Updated: November 16, 2024
Read time: # mins
Attention with Linear Biases Enables Input Length Extrapolation (ALiBi)
Authors: Ofir Press, Noah A. Smith, Mike Lewis
Abstract Summary:
The paper addresses the question of how transformer models can extrapolate to longer sequences during inference than those seen during training. The authors propose a new method called Attention with Linear Biases (ALiBi), which biases the attention scores based on the distance between query and key tokens. This method enables efficient extrapolation, achieving similar perplexity to sinusoidal position embeddings but with faster training and less memory usage. ALiBi's inductive bias towards recency allows it to outperform other position methods on the WikiText-103 benchmark.
Key Concepts:
- Extrapolation in Transformers: The ability of a model to perform well on input sequences longer than those seen during training.
- Position Embeddings: Methods to encode positional information into transformer models, traditionally using sinusoidal or learned embeddings.
- Attention with Linear Biases (ALiBi): A new method that biases attention scores with a penalty proportional to the distance between tokens, eliminating the need for positional embeddings and enabling efficient extrapolation.
- Perplexity: A measurement of how well a probabilistic model predicts a sample, with lower perplexity indicating better performance.
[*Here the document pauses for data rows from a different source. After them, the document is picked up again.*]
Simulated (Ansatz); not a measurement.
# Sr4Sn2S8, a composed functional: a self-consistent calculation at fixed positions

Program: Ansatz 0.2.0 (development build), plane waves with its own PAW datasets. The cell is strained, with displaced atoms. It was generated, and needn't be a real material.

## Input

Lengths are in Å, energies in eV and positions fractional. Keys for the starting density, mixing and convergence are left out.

- WikiText-103 Benchmark: A dataset used for evaluating language models.
Problem Statement:
The main problem addressed is how to enable transformer models to extrapolate efficiently to longer sequences during inference than those encountered during training, without incurring significant computational overhead or memory usage.
Methods and Techniques:
- ALiBi Method: Introduces a linear bias to attention scores based on token distance. This bias is a fixed penalty that increases linearly with distance, allowing models to handle longer sequences efficiently.
- Sinusoidal Position Embeddings: Traditional method where positional information is added to word embeddings using sinusoidal functions.
- Rotary Position Embeddings: Another method that multiplies keys and queries by sinusoidal embeddings at each layer.
- T5 Bias: Modifies attention values by adding a learned, shared bias dependent on the distance between tokens.
Key Results:
- ALiBi models trained on shorter sequences can extrapolate to much longer sequences without a significant drop in performance.
- A 1.3 billion parameter model trained on 1024 tokens with ALiBi achieved the same perplexity on 2048-token sequences as a sinusoidal model trained on 2048 tokens, but trained 11% faster and used 11% less memory.
- ALiBi outperforms sinusoidal, rotary, and T5 position methods on the WikiText-103 benchmark, maintaining strong performance even on very long sequences (up to 10,000 tokens).
Contributions and Innovations:
- Efficient Extrapolation: ALiBi allows transformer models to extrapolate efficiently, reducing the need for longer training sequences and saving computational resources.
- Inductive Bias Towards Recency: ALiBi’s bias towards more recent tokens improves performance on tasks where recent context is more relevant.
- Implementation Simplicity: ALiBi can be implemented with minimal changes to existing transformer code, making it easy to adopt.
Future Work:
The authors suggest exploring further improvements in extrapolation efficiency and applying ALiBi to other tasks and models. They also propose combining ALiBi with other recent innovations in transformer models to achieve even better performance.
Applications:
- Language Modeling: Improving the performance and efficiency of large-scale language models.
- Text Generation: Enabling models to generate longer and more coherent text.
- Machine Translation: Applying ALiBi to translation models to handle longer input and output sequences effectively.